Hello everyone,
I'm asking this question here in the community, because people here know a lot about node-red, but also have a lot of experience with different hardware.
I need advice on a way to achieve what I have planned. Luckily there are so many options out there that I just don't know what will get me to the goal.
Ok now to the essentials.
I work mostly with Siemens CPU S7. So far I used node-red for visualization through the dashboard and small manipulation of values from the PLC. Additionally I collected information from other devices and passed it to the PLC. For this, nore-red has been wonderful and I am very satisfied how well, with the help of the community here in the forum, everything has worked out.
Currently I am learning flutter and dart for mobile app development. And I want to be able to control the PLC with the app I'm developing. The app should have user management so that multiple users can control and monitor the PLC with their own interface.
The thinking for this was to use node-red as the backend and receive input from the app and then send it on to the PLC. The same with the incoming values. The PLC sends the values via node-red to the app.
Which component do I need to realize this? What do I need for this?
My considerations are as follows:
- Creation of a rest API which is then accessed by the app and node-red?
- Communication to node-red via MQTT, using raspi as broker?
- Using node-red api, is that possible?
- http requests. not sure what tools i need for this.
Can someone maybe give me a quick guide on what communication path I can take and what tools I need for this?
Due to the fact that there are so many different things, it would be a waste for me to learn anything only to find out later that it is not suitable for my project.
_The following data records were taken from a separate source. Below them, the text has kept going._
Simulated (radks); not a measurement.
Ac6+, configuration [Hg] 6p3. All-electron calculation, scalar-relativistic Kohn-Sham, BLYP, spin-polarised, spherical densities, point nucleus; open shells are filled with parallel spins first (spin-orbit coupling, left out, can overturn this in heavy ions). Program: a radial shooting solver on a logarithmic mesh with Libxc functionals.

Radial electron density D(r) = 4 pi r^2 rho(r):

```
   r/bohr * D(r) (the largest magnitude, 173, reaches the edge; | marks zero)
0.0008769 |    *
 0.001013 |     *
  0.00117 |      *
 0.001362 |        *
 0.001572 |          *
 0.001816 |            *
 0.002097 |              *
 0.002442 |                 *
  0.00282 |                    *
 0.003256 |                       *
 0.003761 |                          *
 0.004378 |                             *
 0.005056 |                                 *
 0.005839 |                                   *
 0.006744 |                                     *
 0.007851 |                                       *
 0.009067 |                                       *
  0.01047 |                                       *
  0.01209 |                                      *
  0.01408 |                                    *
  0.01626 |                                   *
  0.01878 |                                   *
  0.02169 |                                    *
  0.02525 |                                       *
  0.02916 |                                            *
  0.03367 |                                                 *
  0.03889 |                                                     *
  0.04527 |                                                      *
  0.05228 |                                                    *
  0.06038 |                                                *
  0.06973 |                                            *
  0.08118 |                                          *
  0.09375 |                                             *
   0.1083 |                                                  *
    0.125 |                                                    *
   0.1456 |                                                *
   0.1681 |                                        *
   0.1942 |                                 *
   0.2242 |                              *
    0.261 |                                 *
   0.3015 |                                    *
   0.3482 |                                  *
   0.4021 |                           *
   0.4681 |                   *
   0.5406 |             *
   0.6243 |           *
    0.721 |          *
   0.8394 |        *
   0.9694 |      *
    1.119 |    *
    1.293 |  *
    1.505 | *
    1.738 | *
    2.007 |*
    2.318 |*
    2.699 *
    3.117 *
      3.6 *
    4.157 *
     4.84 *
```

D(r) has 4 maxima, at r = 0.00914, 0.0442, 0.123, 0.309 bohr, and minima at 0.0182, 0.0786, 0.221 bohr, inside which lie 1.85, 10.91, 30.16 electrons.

- I will also recommend not just relying on Node-RED to deliver your API even if you decide to stick with it longer term rather than moving it onto GO or RUST for additional performance. As a REST API is "just" HTTP based, you can make full use of HTTP services such as a web server like NGINX or my current favourite, Caddy. I recommend this for several reasons. First being performance, while not likely to get as much of a gain as with more static assets, there is still a good chance that a web server fronting Node-RED will give you some gains with caching. Possibly also load balancing if you need to scale horizontally. Then there is security. Node-RED does of course support some basic (and not so basic in some cases) security directly but it is a complex and fast-moving platform that is not specifically designed for security. So the security part of me says that a front-end tool is a sensible precaution. You can offload HTTPS processing which will certainly give you performance gains (using a multi-threaded web server rather than a single threaded app). You can also offload authentication and authorisation as well. Leaving Node-RED to get on with doing what it does so well.